As for the Southeast, the impact of the Asian crisis is mitigated by two factors. First, the Southeast is proportionately less exposed to the Asian downturn than other
parts of the country, particularly the West Coast. Less than 15 percent of southeastern exports go to the eight Asian crisis nations. In the West Coast states, more
than 40 percent of exports are bound for Asia; that figure exceeds 50 percent in the states of California and Washington. Just as U.S. gains from the so-called Asian
miracle were concentrated on the West Coast, so are the losses now that the miracle has faltered.
The second mitigating factor for the South is the product mix we export to Asia. Much of our Southeast’s Asian exports are comprised of intermediate goods, which,
as the term implies, are used as inputs in the production of final goods. Intermediate goods include chemicals, plastics and forest products and account for more than
one-third of southeastern exports to Japan. Because intermediate goods are used in the production of other goods, they’re less dispensable than other goods, even at
higher prices. Even at higher prices, however, American manufacturers of immediate goods are so efficient that their products will still be cheaper than can be
obtained from other international competitors.

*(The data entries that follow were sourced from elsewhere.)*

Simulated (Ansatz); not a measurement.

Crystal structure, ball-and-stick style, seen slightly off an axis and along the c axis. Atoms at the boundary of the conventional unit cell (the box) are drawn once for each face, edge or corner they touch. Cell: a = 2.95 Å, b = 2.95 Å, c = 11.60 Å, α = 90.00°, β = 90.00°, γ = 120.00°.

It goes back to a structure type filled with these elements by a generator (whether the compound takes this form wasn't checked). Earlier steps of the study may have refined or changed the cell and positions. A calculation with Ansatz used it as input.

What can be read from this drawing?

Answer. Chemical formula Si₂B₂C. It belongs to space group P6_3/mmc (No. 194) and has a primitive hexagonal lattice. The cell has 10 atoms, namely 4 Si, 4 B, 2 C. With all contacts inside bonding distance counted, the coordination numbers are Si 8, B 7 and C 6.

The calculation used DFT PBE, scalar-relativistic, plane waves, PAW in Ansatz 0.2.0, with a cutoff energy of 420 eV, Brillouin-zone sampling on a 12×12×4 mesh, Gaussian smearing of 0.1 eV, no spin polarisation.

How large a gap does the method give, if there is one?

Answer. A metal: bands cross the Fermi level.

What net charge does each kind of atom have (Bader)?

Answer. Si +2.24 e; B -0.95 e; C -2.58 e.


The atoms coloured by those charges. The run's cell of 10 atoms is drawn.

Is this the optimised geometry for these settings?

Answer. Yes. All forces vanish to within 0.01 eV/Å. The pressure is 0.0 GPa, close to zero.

In short, consumer and business demand in the United States is not likely to be jolted in any devastating way by the combination of rising Asian imports and falling
Asian demand. It appears the Asian storm clouds rolled into the United States in the middle of an extensive economic weatherproofing. Had it hit at any other time, we
might have found considerably more water in our economic basement.
Thank you again for the invitation to share these thoughts with you and for your attention.